IT in Today’s Globe and Mail

The business section of the Globe and Mail today was something of a bonanza for pieces on information technology, and I thought that I’d pass the links along for those of our readers too busy to digest the (or that) morning paper.

First off, of course, is the story about the launch of Windows 7 in Canada. Microsoft’s CEO, Steve Ballmer, showed up in Toronto to give a talk to a bunch of IT professionals, hoping to help them forget about the Vista disaster. The Globe has a whole section online with a dozen or so articles about Windows 7 from various viewpoints. Seems from one of the stories that six in ten companies will skip “upgrading” to 7. Any law firms out there taking the plunge?

Then there’s a story about the CRTC’s decision to permit the big ISPs to engage in traffic shaping (or “throttling” as it is sometimes known). The deal is that Bell and Rogers have to give you 30 days notice that they intend to “shape” your bandwidth. The long CRTC decision — Review of the Internet traffic management practices of Internet service providers — is available online. If I may poach from another news source here, in what is a Globe moment, I offer this quote from CRTC Chairman, Konrad von Finckenstein, and nominate it as one of those most likely to be a source of amusement and wonder in the not too distant future, akin to Ken Olsen’s famous 1977 statement that “There is no reason for any individual to have a computer in his home.” :

“I doubt you will ever have unlimited capacity that can accommodate everybody.”

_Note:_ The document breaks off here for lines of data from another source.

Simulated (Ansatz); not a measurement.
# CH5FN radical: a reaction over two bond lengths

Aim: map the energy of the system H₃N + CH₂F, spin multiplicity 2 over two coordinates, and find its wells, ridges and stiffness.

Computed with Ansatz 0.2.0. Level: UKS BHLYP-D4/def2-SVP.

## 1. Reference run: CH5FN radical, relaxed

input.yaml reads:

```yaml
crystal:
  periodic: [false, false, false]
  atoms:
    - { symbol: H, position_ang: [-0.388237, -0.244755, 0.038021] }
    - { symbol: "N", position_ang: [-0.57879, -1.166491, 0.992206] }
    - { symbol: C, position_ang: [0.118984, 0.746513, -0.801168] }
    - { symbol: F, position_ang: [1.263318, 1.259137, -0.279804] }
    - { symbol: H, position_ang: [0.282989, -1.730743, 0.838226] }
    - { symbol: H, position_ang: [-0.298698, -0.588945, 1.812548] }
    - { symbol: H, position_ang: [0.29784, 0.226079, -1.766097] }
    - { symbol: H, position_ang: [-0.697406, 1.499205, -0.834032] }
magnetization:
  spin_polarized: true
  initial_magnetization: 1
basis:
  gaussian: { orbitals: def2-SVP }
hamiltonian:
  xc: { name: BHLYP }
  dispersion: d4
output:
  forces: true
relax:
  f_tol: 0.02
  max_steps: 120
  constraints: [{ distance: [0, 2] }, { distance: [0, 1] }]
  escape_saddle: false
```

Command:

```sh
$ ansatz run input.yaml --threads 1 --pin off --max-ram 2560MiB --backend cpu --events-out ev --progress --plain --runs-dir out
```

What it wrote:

Heading per saltum to page 10, we find a piece on Thoora, a Canadian internet startup. Thoora hopes to be a news aggregator that starts with the buzz and works back to the original story. There’s a beta site for you to try, and a FAQ to explain things.

And back to page 5 for another big story, this one about Google’s moves to blunt Bing’s advances, a story that the Globe doesn’t put online I suppose because its source is the Wall Street Journal, where it’s behind a paywall. One aspect of the story is the deals each of Microsoft and Google have struck with Twitter to better integrate that company’s data in their search results. In this vein Google has announced a new feature, Social Search, that doesn’t yet appear to be available. Another aspect, that interests me more, sees Google getting into the music sales business: stay tuned for next week’s formal announcement. A signal feature of this service will be the ability to stream a song for a much lower cost than you’d pay to purchase the MP3.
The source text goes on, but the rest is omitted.